Playing House, IRL.

Do you remember when you were a small child, playing House with your siblings or group of friends or maybe even your stuffed animals? It was my favorite game growing up. I had it all figured out – my little six year old self. I was married (to a woman), I had four kids, two dogs, was a famous chef, and my favorite color was blue. I was set.

But damn, how wrong I was about everything my future would be.

Being a twentysomething is one of the hardest things I’ve ever had to do in my entire life. And I know that sounds dramatic, but for all my other twentysomething friends out there, you know that’s the actual truth…right? A very wise professor told me earlier this week, as I was venting/complaining/crying in her office, that the twenties are the shit years. That’s it. The shit years, she said, just like that.

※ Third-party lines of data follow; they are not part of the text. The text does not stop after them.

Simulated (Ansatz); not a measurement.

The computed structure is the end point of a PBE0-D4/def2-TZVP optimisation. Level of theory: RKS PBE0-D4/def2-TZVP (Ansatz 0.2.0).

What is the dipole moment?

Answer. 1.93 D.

Now, don’t get me wrong. I’ve had some really amazing experiences so far in my twenties. I really have discovered a deeper sense of myself, although, I’m coming to realize that that is an everlasting journey. And yet, at least in recent times, there is absolutely no stability in my life. At all. It could also be the fact that I’m graduating. But right now, I feel as if everything in my life is unstable, about to undergo a major transition. I’m graduating, aka losing my job (and have yet to find a new one). Not only that, but I have no idea what I want to do “when I grow up.” I’m trying to emotionally prepare myself for leaving so many amazing friends that I didn’t even realize I had in Buffalo until recently. It’s just…a lot. Everything is changing – relationships, friendships, jobs, location, school, my purpose, my path…and surprise! I have absolutely no control over any of it.

So, what do you do when you feel like your life is spiraling out of control?

  1. Just breathe
    • I’m not kidding. This really helps. Take a deep breath for 4 counts, hold for 2, and then release the breath.  Now repeat. Repeat again. I’ve been doing this a lot lately, because to be honest, I’ve needed it. Taking deep breaths centers you, and brings you back to your core. Everything else might be up in the air, but I still have breath, and having that reminder brings me back.
  2. Do what you need to do, so you can do what you want to do
    • You know what? I hate transcribing interviews. But if I want to graduate, I have to do it. And you want to know what else? The job search is incredibly stressful, but I need to apply to jobs so I can actually do something with my life after graduation. It sucks, and that’s okay, but some things, you just can’t avoid.
  3. Take time for yourself today, so you can be your best self tomorrow 
    • AKA, instead of going out with friends, buy yourself $50 worth of wine on a Friday night, stay in, drink, clean your room, and sleep. Hypothetically speaking, of course. And I can’t take credit for this one. A good friend of mine gave me this little nugget of advice. In other words, do what you need to do to take care of yourself today, right now, when you need it, so that way, you can be your best self for others, later.
  4. Trust the universe. 
    • This is my new favorite saying lately. I apologize, I feel like it’s been in the past twenty blog posts I’ve written, and I say it at least five times a day. But really, trust in the universe, and the universe will give back. Others choose to pray. I choose to trust in the universe. It’s the idea of karma. Send good vibes out, and good vibes will be returned.

And although it was much easier as a six year old playing House, it is (kind of) exciting to be actually living a real life now, no matter how stressful it may be.